I was aware that there were observations of galaxies that required coming up with something to reconcile them with the known laws of physics. I still have a question in my mind about whether dark matter is the best solution to that problem. Since then, has the dark matter hypothesis been able to make predictions that have been experimentally or observationally verified?
Yup. Quite a lot, actually.
Another bit of evidence comes from X-ray observations of large clusters of galaxies. They tend to collect hot gas in the middle, and that can be used to measure their mass, directly from the X-ray temperature.
It's a lot more mass than the visible matter can account for.
More recently, the mean density of the universe and separately the "baryonic" (normal matter) density can be measured from fluctuations in the microwave background. The shape of the spectrum is not consistent with a universe where all the matter interacts electromagnetically (and all normal matter does). People made predictions about the shape of the spectrum 20 years ago, but WMAP only recently measured it at small enough scales to tell whether the earlier dark matter measurements from big bang nucleosynthesis were correct (both measurements are sensitive in different ways to the ratio of normal to total matter, and give rather precise and consistent results).

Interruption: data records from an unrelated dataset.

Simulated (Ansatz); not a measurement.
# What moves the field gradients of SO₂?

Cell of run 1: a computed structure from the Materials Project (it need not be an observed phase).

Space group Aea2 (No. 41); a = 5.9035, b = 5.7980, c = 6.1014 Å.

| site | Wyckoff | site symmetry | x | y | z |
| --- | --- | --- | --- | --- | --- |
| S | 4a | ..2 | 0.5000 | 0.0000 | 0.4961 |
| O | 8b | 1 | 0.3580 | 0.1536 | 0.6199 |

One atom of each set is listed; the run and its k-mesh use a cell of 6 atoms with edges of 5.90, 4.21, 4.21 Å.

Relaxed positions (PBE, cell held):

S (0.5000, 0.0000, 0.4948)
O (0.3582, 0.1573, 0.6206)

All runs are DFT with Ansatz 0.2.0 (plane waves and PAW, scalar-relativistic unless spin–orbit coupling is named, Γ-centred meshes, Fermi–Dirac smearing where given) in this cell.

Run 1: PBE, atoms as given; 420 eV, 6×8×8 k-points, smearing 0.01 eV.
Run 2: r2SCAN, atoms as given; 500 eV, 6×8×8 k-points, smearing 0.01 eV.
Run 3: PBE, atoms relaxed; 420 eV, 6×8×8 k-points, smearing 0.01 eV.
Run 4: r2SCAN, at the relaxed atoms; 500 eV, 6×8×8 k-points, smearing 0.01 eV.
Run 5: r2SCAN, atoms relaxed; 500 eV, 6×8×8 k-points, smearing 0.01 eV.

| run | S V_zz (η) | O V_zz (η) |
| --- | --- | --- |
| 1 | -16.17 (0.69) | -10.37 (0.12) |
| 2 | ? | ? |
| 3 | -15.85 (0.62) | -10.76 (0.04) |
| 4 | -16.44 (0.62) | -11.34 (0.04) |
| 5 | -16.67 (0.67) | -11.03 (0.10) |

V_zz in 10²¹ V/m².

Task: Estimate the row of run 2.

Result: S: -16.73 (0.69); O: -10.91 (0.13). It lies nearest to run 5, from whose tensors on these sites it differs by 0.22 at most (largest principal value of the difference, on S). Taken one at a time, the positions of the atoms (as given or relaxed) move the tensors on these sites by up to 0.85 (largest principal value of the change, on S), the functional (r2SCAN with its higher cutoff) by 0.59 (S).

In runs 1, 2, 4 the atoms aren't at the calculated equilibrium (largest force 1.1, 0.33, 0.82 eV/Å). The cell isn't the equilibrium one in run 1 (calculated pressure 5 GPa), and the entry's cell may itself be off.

Note that not all normal matter is luminous. The CMB results tell you about
all normal matter, even the stuff you can't see in emission, by its effect in absorption. If it doesn't absorb or emit, it's dark matter; that's what dark matter means.
There is more. I'll steer you to a recent popular book for an exhaustive list. Lawrence Krauss' "A Universe From Nothing" appears to be fairly up to date.
You can go to Brian Greene's book if you want to get really esoteric (and keep in mind that not everyone buys into string theory).